Many IT objectives relate to projects, whether it is new software design projects, hardware or software implementation projects, or website development projects. Unfortunately, IT projects have an especially poor track record for successful implementation. In fact, research indicates that up to 70 per cent of IT projects fail to deliver their objectives. According to the British Computer Society, only 16 per cent of IT projects – at best – can be considered truly successful. Failure in IT projects can be defined in the same way as failure in any other project: the project was not delivered on time or on budget, or it simply didn’t deliver what it was supposed to deliver.

In this article I look at three IT KPI examples to help you measure project performance: IT Project Schedule Variance (IT PSV), IT Project Cost Variance (IT PCV), and IT Project Earned Value (IT EV). As always, feel free to adapt or add to these IT KPIs to make them a better fit with your business objectives.

Let’s look at each of the KPI examples in turn:

IT Project Schedule Variance (IT PSV)

This IT KPI helps to answer the following question: ‘To what extent are our IT projects delivered on schedule?’ It is calculated as follows:

IT Project Schedule Variance (IT PSV) = Scheduled Completion Time (SCT) – Actual Completion Time (ACT)

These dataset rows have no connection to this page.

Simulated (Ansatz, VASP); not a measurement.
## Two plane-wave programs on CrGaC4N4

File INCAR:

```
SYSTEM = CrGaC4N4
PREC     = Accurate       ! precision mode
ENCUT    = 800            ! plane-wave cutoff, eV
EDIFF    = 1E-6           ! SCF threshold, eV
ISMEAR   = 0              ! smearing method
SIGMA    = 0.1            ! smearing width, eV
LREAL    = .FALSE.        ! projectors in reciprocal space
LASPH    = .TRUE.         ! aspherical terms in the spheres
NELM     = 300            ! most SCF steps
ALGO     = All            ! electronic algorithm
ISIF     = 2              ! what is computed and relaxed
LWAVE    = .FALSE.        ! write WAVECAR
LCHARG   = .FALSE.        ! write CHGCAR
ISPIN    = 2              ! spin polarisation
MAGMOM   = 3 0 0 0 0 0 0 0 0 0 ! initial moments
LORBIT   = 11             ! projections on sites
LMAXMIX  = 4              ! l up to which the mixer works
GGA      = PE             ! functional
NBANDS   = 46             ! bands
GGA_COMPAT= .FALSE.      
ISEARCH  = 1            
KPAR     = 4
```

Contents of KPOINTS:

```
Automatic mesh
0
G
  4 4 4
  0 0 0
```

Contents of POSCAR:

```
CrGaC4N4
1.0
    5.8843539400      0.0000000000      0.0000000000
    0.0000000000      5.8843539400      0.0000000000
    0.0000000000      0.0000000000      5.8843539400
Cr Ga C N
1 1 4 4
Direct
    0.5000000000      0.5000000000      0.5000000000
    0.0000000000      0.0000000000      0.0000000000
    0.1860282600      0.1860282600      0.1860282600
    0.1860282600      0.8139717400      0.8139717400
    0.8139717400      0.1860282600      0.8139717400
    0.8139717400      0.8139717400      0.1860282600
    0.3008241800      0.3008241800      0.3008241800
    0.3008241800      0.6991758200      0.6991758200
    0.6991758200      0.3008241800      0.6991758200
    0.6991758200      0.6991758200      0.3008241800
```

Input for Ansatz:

Where ACT and SCT are measured in time intervals such as days or weeks.

Example: Your company is running three separate IT projects:

IT Project A: SCT = 105; ACT = 129

IT Project B: SCT = 25; ACT = 25

IT Project C: SCT = 40; ACT = 35

The IT PSV for each project is as follows:

IT PSV Project A = 105 – 129 = -24

IT PSV Project B = 25 – 25 = 0

IT PSV Project C = 40 – 35 = 5

If you want to calculate the total IT Project Schedule Variance (i.e. the schedule variance of all projects combined) you simply add the individual IT project variances for each separate IT project together for an actual number, or calculate a straight or weighted average variance score:

In this instance, total IT PSV = -19 (-24 + 0 + 5).

If the IT Project Schedule Variance is zero then the project was completed on time, as promised. If the variance is negative it shows an overrun and if the variance is positive it highlights completion ahead of the planned completion date. However, keep in mind that positive numbers may indicate poor planning or the IT project owner’s deliberate attempt to add too many contingency days into the project so they can look good when it’s finished ahead of time!

IT Project Cost Variance (IT PCV)

This IT KPI helps to answer: ‘To what extent are our IT projects delivered on budget?’ It is calculated as follows:

IT Project Cost Variance (IT PCV) = Scheduled Project Cost (SPC) – Actual Project Cost (APC)

Example: Going back to the three separate projects outlined above, the costs were:

IT Project A: SPC = $800,000, APC = $950,000

IT Project B: SPC = $150,000, APC = $152,000

IT Project C: SPC = $350,000, APC = $300,000

The IT PCV for each project is therefore:

IT Project A = -$150,000 ($800,000 – $950,000)

IT Project B = -$2,000 ($150,000 – $152,000)

IT Project C = $50,000 ($350,000 – $300,000)

To calculate the overall IT Project Cost Variance simply add the individual project variances for every separate IT project together for an actual number or calculate a straight or weighted average variance score:

In this instance, total IT PCV = -$102,000 (-$150,000 + -$2,000 + $50,000).

If the IT Project Cost Variance is zero then the project was completed on budget, as promised. If the variance is negative it shows an over spend and if the variance is positive it shows the project was delivered under budget. Like the IT PSV above, a positive number may indicate poor planning or the IT project owner’s deliberate attempt to inflate the estimated budget so they can look good when it’s finished under budget.

IT Project Earned Value (IT EV)

This IT KPI helps to answer: ‘To what extent are our IT projects making the desired progress?’ It is calculated as follows:

IT Earned Value (IT EV) = Budgeted Cost of Work Performed (BCWP) × per cent complete

Where:

  • BCWP is the total budgeted costs for labour and resources for the project.
  • Performance Level = Actual Cost of Work Performed (ACWP) / Earned Value (EV) x 100
  • Actual Cost of Work Performed (ACWP) is the total amount in labour and resources that has been spent on the project to date.

Example: You have initiated an IT project with a total BCWP of $200,000. So far the ACWP (or what’s actually been spent so far) is $145,000. However, the project is only 30 per cent complete:

In this instance, the IT Earned Value (IT EV) = $60,000 ($200,000 × 30 per cent).

The Performance Level is therefore 241 ($145,000 / $60,000 x 100).

When using IT EV, remember that project costs rarely occur exactly and when as budgeted, so it’s perhaps best to treat this IT KPI more as an early warning indicator.

If you would like to see more examples of IT KPIs or metrics in other key business areas, why not browse our KPI library for more inspirations. Completely free to use, the library is designed to help you choose the right measures for you and your company.

As with any KPI examples, it is important to customise the key performance indicator to your business, and develop your own unique KPIs that are tied to your strategy.